So Proudly We Hail(ed); or, Movies They Dare Not Make Today

Well, they sure don’t make them as they used to. I don’t know how many times you have uttered that line, indifferent to the rules of grammar, whether as a lament or a sigh of relief. Take So Proudly We Hail, for instance, the 1943 war drama I watched last night. Until I decided that doing so would be rather too self-indulgent (considering my love for a certain leading lady), I thought of discussing it yesterday, corresponding with the anniversary of the radio version in which stars Claudette Colbert, Paulette Goddard, and Veronica Lake reprised their original roles (along with the long forgotten Sonny Tufts) on the Lux Radio Theatre.

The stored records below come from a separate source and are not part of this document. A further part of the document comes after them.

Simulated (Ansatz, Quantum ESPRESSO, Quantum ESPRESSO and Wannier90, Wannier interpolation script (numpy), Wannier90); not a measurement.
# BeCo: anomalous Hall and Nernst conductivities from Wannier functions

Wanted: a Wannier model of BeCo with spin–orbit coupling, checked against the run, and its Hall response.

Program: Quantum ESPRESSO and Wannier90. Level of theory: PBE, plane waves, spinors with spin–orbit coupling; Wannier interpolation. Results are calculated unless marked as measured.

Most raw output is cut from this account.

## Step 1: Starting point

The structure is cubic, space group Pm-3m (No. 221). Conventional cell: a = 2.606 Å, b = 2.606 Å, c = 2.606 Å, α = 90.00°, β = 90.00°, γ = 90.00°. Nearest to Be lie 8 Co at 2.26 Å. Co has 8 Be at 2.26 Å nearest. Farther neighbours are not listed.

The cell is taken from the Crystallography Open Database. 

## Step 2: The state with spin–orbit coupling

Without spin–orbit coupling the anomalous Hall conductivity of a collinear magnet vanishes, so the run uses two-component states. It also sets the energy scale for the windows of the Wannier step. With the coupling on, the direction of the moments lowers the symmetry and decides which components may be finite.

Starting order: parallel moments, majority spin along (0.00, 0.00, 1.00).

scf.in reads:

So Proudly We Hail is a well-crafted, surprisingly unsentimental, and highly engaging melodrama about US army nurses serving their country in the battlefield that was the Philippines during the Second World War; as such, it is also unabashed wartime propaganda. I do not think that any producer in Hollywood today would dare to remake it, say, with Julia Roberts, Winona Rider, and Scarlett Johansson (to pick three contemporary actresses approximately of the respective ages of the three original leads). Why not? Allow me to speculate.

There’s a war on, lest we forget; but it doesn’t seem to reunite the West (or any Western nation) against a clearly defined enemy. Instead, we find ourselves in a war on terror—and the terror appears to be as much the cause as it is the effect, violence and violations being brought on by so-called anti-terrorist measures that continue to provoke it. This is not a time in which to express pride in one’s country or its elected representatives; and those making decisions in Hollywood today seem least inclined foster a sense of loyalty and regard. I don’t think, though, that widespread dissatisfaction and skepticism—a critical attitude only the thoughtless or unthinking ever entirely suppress—account for the current rejection of propaganda drama.

As the reception of Clint Eastwood’s latest film suggests, people are not lining up to see movies with a political message. They might accept a controversial documentary inviting us to take sides; but they no longer appreciate being manipulated or swayed by dramatic fare. Propaganda is a dirty word these days, dirtier by far than advertising, which is still being tolerated. However much we might groan, we tend to allow the promotion of a product, but get squeamish when it comes to the advancement of an idea. Corporations have taken a prominent place in—or even taken the place of—the government; and when peddling products, advertisers appeal to the individual, whereas propaganda seeks to motivate the community. It simply pays to stimulate division and selfishness, a targeting strategy generally marketed as choice. There no longer is a public, it seems; there are only people; and for advertising purposes, several million of these supposed individuals will do.

Unlike today’s conflicts, the Second World War was not endorsed by big business; companies were not eager to surrender sales or give up the production of consumer goods for a nation that needed to consolidate precious resources. So, I don’t think we’ll get to see Scarlett Johansson grabbing a hand grenade and blowing herself up for the sake of her country (as Veronica Lake’s character does) or picking up an empty can of soda for the benefit of the planet. Instead, she’ll grab that soft drink or lipstick or pair of designer shoes and fight for what she believes in . . . or what those placing the products in her hands want us to believe.

I did not grow up in a country or an age in which it was easy or felt right to be proud of one’s people; and, watching a film like So Proudly We Hail I sense that to be a profound loss. We so proudly hail individuality these days because corporations hand out the flags and buttons to match, knowing that we are at our most receptive and vulnerable when we are at our greediest.

2 Replies to “So Proudly We Hail(ed); or, Movies They Dare Not Make Today”

  1. Interesting write up today. While I agree that Hollywood probably has a message to spread, I think the recent spate of WWII films over the last couple of years has been as much about a dying generation of unrecognized heroes. Sort of a final goodbye tribute. WWII vets are dying at a high rate and that unrecognized (by the current generations) heroism – such as the son on whom the book Flag of our Fathers was based upon – is coming fast. But yes, I would agree that Hollywood has a second agenda as well.

    Like

  2. What intrigues me when I watch and think about 1940s movies like So Proudly is that they not only comment on the war but attempt to shape it as it is being fought. I have not seen Flags, by the way.